The Dreyfus Model
Recently I read Pragmatic Thinking and Learning, by Andy Hunt. One of the early chapters deals with the Dreyfus model of skill acquisition, and applies it to software development.
The Dreyfus model identifies 5 skill levels:
- Wants to achieve a goal, and not particularly interested in learning.
- Requires context free rules to follow.
- When something unexpected happens will get stuck.
- Advanced Beginner
- Beginning to break away from fixed rules.

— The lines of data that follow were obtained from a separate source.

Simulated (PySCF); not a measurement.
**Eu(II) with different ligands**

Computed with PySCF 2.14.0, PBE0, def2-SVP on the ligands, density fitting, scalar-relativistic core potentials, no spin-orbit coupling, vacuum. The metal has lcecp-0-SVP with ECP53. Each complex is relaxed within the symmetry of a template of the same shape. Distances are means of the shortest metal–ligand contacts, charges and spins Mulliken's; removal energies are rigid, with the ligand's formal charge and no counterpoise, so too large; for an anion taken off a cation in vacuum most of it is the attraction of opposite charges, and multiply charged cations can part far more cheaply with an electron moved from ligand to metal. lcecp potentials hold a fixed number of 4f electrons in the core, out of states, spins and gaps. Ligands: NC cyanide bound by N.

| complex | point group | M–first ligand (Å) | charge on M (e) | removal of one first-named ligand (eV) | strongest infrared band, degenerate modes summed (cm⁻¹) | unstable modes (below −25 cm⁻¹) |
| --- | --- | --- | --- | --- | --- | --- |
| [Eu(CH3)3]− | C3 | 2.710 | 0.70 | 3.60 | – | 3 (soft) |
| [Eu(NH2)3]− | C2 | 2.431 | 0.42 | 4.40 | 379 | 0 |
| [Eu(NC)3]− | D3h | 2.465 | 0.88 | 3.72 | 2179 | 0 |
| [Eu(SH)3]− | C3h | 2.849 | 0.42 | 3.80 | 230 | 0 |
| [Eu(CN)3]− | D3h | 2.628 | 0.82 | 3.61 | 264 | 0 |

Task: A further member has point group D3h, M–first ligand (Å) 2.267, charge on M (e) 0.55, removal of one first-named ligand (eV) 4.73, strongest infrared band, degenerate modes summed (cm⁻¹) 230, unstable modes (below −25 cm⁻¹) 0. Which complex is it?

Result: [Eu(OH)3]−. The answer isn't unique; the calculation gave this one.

- Can accomplish tasks on own, but still has difficulty troubleshooting.
- Wants information fast.
- Developed a conceptual model of task environment.
- Able to troubleshoot.
- Beginning to solve novel problems.
- Seeks out and solve problems.
- Shows initiative and resourcefulness.
- May still have trouble determining which details to focus on when solving a problem.
- Needs the big picture.
- Able to reflect on approach in order to perform better next time.
- Learns from experience of others.
- Applies maxims and patterns.
- Primary source of knowledge and information in a field.
- Constantly look for better ways of doing things.
- Write books and articles and does the lecture circuit.
- Work from intuition.
- Knows the difference between irrelevant and important details.
Hunt makes some observations about how to progress towards higher Dreyfus levels:
- Most people do not progress beyond the Advanced beginner level.
- To reach an expert level will take at least 10 years of practice. Not simply doing the job, but actively focusing at improving.
- To progress you must accept responsibility, simply following orders will not work.
There are several things about the Dreyfus model which resonate with me, as someone round the advanced beginner/competent level of software development. I certainly have a problem distinguishing between relevant and unimportant details when looking at other folks code. I am poor at applying design patterns, because I don't know them very well and have not practised them. I'm still quite rule based about what I do.
Much later in the book, Hunt discusses how to practice, and makes a particularly important point; you have to have a safe environment in which to experiment. There are two aspects to this. You need to make your coding safe with source control, unit test and build automation. These practices should be applied to your learning projects as well as professional work. (I need to set up build automation for my learning projects). And secondly it has to be OK if you fail - you'll never try anything new unless it is.